By Christopher Coble, Esq. | Last updated on

Jack Montague, who was captain of Yale's basketball team before being expelling for having non-consensual sex with another student, is now suing the school, alleging that he was unfairly targeted for punishment and would not have been prosecuted had he not been a man. It's a reversal of most Title IX lawsuits following campus sexual misconduct cases, this time with the accused claiming the school did not properly protect his rights.

Montague's lawsuit isn't the first of its kind, but does it have a chance of winning?

Discrimination of a Different Stripe

Montague's claims center around a previous investigation by the U.S. Department of Education's Office of Civil Rights, one that determined Yale was "deficient in a number of areas" when it came to responding to and investigating complaints of sexual harassment and assault. The lawsuit claims the university "was under enormous pressure to show it took seriously female students' complaints" and was therefore "tough on men who 'victimize' female students."

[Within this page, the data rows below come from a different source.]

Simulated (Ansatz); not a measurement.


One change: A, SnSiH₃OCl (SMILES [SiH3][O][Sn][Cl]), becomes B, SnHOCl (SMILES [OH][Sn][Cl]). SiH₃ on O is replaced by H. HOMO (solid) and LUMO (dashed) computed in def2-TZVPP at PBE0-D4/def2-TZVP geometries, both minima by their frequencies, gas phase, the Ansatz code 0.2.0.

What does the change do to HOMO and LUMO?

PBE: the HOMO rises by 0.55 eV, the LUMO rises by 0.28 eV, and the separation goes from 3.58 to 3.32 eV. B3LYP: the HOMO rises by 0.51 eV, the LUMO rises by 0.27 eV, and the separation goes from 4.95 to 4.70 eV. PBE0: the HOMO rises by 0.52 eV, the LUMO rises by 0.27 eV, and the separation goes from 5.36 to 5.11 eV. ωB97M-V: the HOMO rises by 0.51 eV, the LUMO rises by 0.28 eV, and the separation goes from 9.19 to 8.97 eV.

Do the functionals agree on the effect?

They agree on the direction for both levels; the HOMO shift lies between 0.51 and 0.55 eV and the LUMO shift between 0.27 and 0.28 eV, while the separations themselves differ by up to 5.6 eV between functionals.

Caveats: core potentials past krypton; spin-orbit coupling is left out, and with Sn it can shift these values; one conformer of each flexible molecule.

Montague, who was expelled in February of this year, has maintained the incident in October 2014 was consensual, and his lawsuit claims that the victim, referred to as Jane Roe, only wanted him to receive counseling, but Yale's Title IX department pressured her into filing a formal complaint. The ex-Eli was only months from graduation and is seeking full reinstatement, expungement of his record, and damages from the school.

The Learning Process

So does his theory hold water? Obviously, Yale doesn't think so. A spokesperson told The Wall Street Journal the lawsuit was "factually inaccurate and legally baseless." And similar claims made by similarly accused college students have been unsuccessful, most recently a Columbia student's lawsuit against the school over allegations made by Emma Sulkowicz, who became famous for continually carrying a mattress around campus as part of her senior art thesis.

Schools are generally given significant leeway when it comes to policing their own students, but many colleges and universities are struggling with the requirements of Title IX when it comes to investigating and prosecuting allegations of sexual misconduct. Lawsuits like Montague's are the seemingly unavoidable growing pains of institutions of higher learning morphing into investigatory bodies.